Hovland, Ingie. 2013. Mission station Christianity: Norwegian missionaries in colonial Natal and Zululand, southern Africa 1850-1890

Hovland, Ingie. 2013. Mission station Christianity: Norwegian missionaries in colonial Natal and Zululand, southern Africa 1850-1890. Leiden and Boston: Brill.

Reviewed by Casey Golomski (University of the Witwatersrand)

In Mission Station Christianity, Ingie Hovland gives religious studies scholars and anthropologists a concise and useful case study of the Norwegian Missionary Society’s (NMS) colonial encounters with Zulu peoples in nineteenth century Southern Africa. The book is part of Brill’s interdisciplinary Studies in Christian Mission series that presents historical, global case studies of transcultural missionary movements. This is her first book.

Mission Station Christianity sits squarely within the anthropology of Christianity, taking cue from Engelke’s (2007) elaboration of the “problem of presence,” or how Christians in different places at different times make God visible and material. Hovland addresses this question by interrogating mission stations as theoretical spaces, namely sites for the production of cultural difference (cf. Gupta and Ferguson 1997) in history that also produce God’s presence in material form. She follows Robbins’ (2007) and Cannell’s (2006) re-readings of the Comaroffs’ Revelation and Revolution (1991, 1997) as a base for the theoretical approach to Christianity and culture. To avoid reducing the former to the latter, Christianity is taken as a polythetic concept where different locally situated versions of religion are made up of unique bundles of themes, expressed per historical and cultural setting. Hovland adopts a stance of methodological agnosticism (McCutcheon 1999) and aims to uphold Christianity as a serious, ever-changing force that implicates itself in histories of mission and colonialism in Southern Africa and elsewhere globally.
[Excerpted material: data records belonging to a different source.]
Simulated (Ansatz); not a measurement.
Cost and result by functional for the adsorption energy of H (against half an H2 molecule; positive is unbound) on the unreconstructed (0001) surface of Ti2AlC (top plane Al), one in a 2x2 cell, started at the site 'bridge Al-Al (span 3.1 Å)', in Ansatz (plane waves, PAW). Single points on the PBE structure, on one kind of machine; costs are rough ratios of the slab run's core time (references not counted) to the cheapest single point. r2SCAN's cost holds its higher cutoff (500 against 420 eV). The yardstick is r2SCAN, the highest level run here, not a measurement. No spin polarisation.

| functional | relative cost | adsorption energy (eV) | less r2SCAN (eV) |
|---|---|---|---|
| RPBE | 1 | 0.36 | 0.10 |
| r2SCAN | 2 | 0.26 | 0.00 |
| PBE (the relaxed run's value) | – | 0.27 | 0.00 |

Hovland introduces two tensions in the historical and ethnographic record that frame the overall analysis of the relation between mission Christianity and space. One the one hand, missions sought equality between themselves and people they sought to evangelize, but “ended up developing patterns of interactions that facilitated European predominance.” This Hovland later terms a “colonial double vision.” The ideology of equality permeated Norwegian mission work from its early days in southern Africa into the era of apartheid where her own parents were involved, although its non-application in the former historical period and Africans’ exclusion from pastoral roles becomes a motive for analysis.

The other concept or tension she explores is more spatially based and derives from Houghton’s idea of mission “station strategy” (Simensen et al. 1986), where the majority of activities become firmly rooted in a singular location of the mission station as missionaries make it a more permanent site of residence and work. This strategy contrasts to a travelling or nomadic presence on local landscapes, one for which Hovland notes the Norwegian missions advocated yet did not realize in evangelizing practice with Zulu peoples. For the most part, they stayed put on land-cum-property they appropriated from Zulu peoples.

Overall, dependence on white male missionary authority at the station went hand in hand with dependence on spaces in the colonial Natal-Zululand landscape that became Christian. This spatial dynamic was gendered and racialized and was par for the historical course of missionary evangelism in colonial southern Africa. This landedness—and Christian religion as conceptualized through space broadly—is a critical point of analysis. A running claim is that as Norwegian missionaries stayed and Christianized their new plots, their bodies, actions and ideologies were culturally and theologically reshaped by that same land in the process. This seemingly space-based dynamic is clearly argued and well presented throughout the book.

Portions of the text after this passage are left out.